Greening has plenty of fight

Colin Greening had his first Gordie Howe hat trick on Tuesday night. (QMI Agency file photo)

Colin Greening had his first Gordie Howe hat trick on Tuesday night. (QMI Agency file photo)

DON BRENNAN, QMI Agency

, Last Updated: 1:18 AM ET

OTTAWA - The left cheek is swollen, the left eye black and blue.

 

Colin Greening looks a little like he’s been run over by a truck. Headfirst.

So, how’s the face feeling, Greening?

“It’s fine,” the Senators rookie winger says without missing a beat. “How’s yours?”

Greening was involved in his third NHL scrap Tuesday in Tampa, going toe-to-toe with defenceman Keith Aulie in a battle of two big boys.

Aulie, who stands three inches taller than Greening, was objecting to a questionable check. And Greening didn’t blame him.

“I looked at the hit, and it looked a little dirty, I’m not going to lie to you,” said Greening, who completed his first career Gordie Howe hat trick by also scoring a goal and an assist. “I can see why he was mad. It’s just one of those things that happens in the game. I just wanted to stand up for myself.”

As a 6-foot-3, 211-pounder, Greening could stand to get a little more aggressive. Coach Paul MacLean didn’t mind one bit seeing him drop his gloves, especially given the circumstances.

“For me, it was just two guys who didn’t get along real well,” said MacLean. “That’s how they settle it in hockey. I thought it was fine. I was glad I wasn’t in it. The best part for me was just watching.”

Greening joked about coming out on the short end.

“Face has got a little ice on it, hand is a little banged up,” he said. “That’s what happens when you punch his visor, I guess. Overall, I’m fine.”

Greening was one of 12 Senators who signed up for more on-ice lessons when the team brought its fight coach to practice a couple of weeks ago.

“I think because of my size, and the way I play, it’s bound to happen,” he said of fighting. “I haven’t fought too many times this year, but it does happen, but I guess that’s why we try to prepare as much as we can.”

Reunited with Jason Spezza and Milan Michalek on the team’s first line, Greening busted out of a 14-game slump when he gave the Senators a 2-0 lead near the 18th minute of the first period. Yes, that was a big, old monkey climbing off his back as he celebrated the event with teammates a second later.

“Especially after the stint I was having, it was really nice,” he said. “It was a little frustrating, but I showed the confidence the coach had to put me back with Spezza and Michalek ... it was nice to put that goal finally in.”

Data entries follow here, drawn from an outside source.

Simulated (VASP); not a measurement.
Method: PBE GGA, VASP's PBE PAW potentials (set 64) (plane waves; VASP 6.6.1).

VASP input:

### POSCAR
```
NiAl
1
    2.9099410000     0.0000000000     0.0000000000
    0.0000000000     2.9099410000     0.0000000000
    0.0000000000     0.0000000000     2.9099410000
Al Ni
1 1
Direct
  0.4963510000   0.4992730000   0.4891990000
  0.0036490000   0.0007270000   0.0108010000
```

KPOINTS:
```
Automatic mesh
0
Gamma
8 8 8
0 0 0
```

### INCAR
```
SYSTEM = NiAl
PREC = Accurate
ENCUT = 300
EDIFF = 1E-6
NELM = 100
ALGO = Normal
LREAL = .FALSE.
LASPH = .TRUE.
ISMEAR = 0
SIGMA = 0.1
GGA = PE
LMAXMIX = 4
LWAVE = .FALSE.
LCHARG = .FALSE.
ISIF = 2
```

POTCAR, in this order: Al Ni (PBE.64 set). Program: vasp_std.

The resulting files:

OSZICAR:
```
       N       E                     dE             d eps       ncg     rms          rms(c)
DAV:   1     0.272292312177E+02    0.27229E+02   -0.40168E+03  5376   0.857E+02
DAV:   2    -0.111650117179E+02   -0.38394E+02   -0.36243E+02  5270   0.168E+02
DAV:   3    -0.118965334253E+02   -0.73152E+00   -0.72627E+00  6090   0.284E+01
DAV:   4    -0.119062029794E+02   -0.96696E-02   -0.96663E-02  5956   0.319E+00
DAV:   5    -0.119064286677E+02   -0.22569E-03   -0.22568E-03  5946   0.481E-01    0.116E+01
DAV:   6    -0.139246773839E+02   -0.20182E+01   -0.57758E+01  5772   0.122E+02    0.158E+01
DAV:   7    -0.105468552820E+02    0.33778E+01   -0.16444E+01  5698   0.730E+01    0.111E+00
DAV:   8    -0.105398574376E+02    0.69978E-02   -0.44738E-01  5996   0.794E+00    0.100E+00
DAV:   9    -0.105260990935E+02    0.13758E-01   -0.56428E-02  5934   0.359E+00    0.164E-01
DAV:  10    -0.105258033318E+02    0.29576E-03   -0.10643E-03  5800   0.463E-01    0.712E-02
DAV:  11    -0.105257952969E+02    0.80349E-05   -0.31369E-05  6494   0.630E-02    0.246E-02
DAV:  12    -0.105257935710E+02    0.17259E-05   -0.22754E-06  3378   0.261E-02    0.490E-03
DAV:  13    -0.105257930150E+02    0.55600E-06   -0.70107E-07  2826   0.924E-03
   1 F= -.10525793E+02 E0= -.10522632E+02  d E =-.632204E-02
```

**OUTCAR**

So, MacLean’s message was sent and received?

“I think when you play less minutes like I have been lately, you kind of reflect on it,” Greening said of the slump. “It’s pretty much getting back to basics, and you kind of focus on what makes you strong as a player. In an 82-game schedule, I think you can lose sight of that sometimes. I think that was just one of the things I reiterated to myself. Just play the way I was in the beginning of the year. I guess it kind of worked.”

BISHOP TO-KNIGHT 2

The St. Louis guy wearing the St. Louis gear will be making his Ottawa debut Thursday night against a team of Blue shirts. Yes, Ben Bishop was reminded more than once the Eastern Conference-leading Rangers — you know, Marion Gaborik and Brad Richards and the boys — were going to be the opponents for his first home game as a Senator. Bishop, a 25-year-old who now has 11 NHL games under his belt, noticed that the media contingent visiting with him in the Ottawa home room after Wednesday’s practice was a “little different” than he was used to seeing. He meant in size, or better the number of actual bodies, more than different-odd. Also, he needs to get used to the names on the backs of the jerseys over his new teammates shoulders. “You don’t really know any of the guys, so you’ve got to learn the guys names, the staff ... it’s a little different,” he said. “It takes a little bit of time but the guys are really easy. It’s not hard.” As for the pressure he faces, Bishop said: “It’s your job. You’ve just got to go out and play hockey. I think you might get a little bit of nerves, but once the puck drops all that goes away and it just goes back to natural ability, playing goalie. I think you take it one day at a time.” The most pressure Bishop ever faced before becoming a Senator, he said, was being a hometown guy in St. Louis playing his first game for the Blues. But he also claims to know what he’s getting into in Ottawa. “Any Canadian city is a big hockey market,” Bishop said. “I’m excited to be here.”

ICE CHIPS

D Chris Phillips practised Wednesday with a shield covering his freshly broken nose and he’s expected to play against the Rangers ... Spezza and D Erik Karlsson skipped Wednesday’s practice for “maintenance” purposes, but both will play against the Rangers.